Skip to content

rolling_cv

rolling_cv

Rolling cross-validation for time-series models.

RollingCV

RollingCV(
    initial_train_size: int, test_size: int, step: int = 1
)

Generates indices for rolling cross-validation splits.

This is adapted from the MLSP project for time-series validation.

PARAMETER DESCRIPTION
initial_train_size

Size of the initial training set.

TYPE: int

test_size

Size of the test set (forecast horizon).

TYPE: int

step

Step size to move the training window forward.

TYPE: int DEFAULT: 1

Source code in fplx/models/rolling_cv.py
def __init__(self, initial_train_size: int, test_size: int, step: int = 1):
    if initial_train_size <= 0 or test_size <= 0 or step <= 0:
        raise ValueError(
            "initial_train_size, test_size, and step must be positive integers."
        )
    self.initial_train_size = initial_train_size
    self.test_size = test_size
    self.step = step

split

split(X) -> Generator[tuple[ndarray, ndarray], None, None]

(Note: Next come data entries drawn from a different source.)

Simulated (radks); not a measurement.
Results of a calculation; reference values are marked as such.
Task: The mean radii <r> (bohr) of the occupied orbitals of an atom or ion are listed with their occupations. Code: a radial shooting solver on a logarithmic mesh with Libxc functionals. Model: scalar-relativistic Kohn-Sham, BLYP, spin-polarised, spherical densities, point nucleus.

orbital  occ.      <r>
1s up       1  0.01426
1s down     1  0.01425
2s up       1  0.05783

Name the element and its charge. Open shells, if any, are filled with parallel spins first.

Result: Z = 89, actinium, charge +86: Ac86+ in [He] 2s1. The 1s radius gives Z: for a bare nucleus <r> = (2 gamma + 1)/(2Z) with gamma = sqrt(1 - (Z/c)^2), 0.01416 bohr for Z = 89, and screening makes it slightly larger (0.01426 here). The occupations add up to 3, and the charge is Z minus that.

Generate indices to split data into training and test sets.

PARAMETER DESCRIPTION
X

Time series data.

TYPE: array - like

YIELDS DESCRIPTION
train_indices

The training set indices for that split.

TYPE:: ndarray

test_indices

The testing set indices for that split.

TYPE:: ndarray

Source code in fplx/models/rolling_cv.py
def split(self, X) -> Generator[tuple[np.ndarray, np.ndarray], None, None]:
    """
    Generate indices to split data into training and test sets.

    Parameters
    ----------
    X : array-like
        Time series data.

    Yields
    ------
    train_indices : np.ndarray
        The training set indices for that split.
    test_indices : np.ndarray
        The testing set indices for that split.
    """
    n_samples = len(X)
    if self.initial_train_size + self.test_size > n_samples:
        raise ValueError(
            "initial_train_size + test_size is larger than the number of samples."
        )

    train_start = 0
    while train_start + self.initial_train_size + self.test_size <= n_samples:
        train_end = train_start + self.initial_train_size
        test_end = train_end + self.test_size

        train_indices = np.arange(train_start, train_end)
        test_indices = np.arange(train_end, test_end)

        yield train_indices, test_indices

        train_start += self.step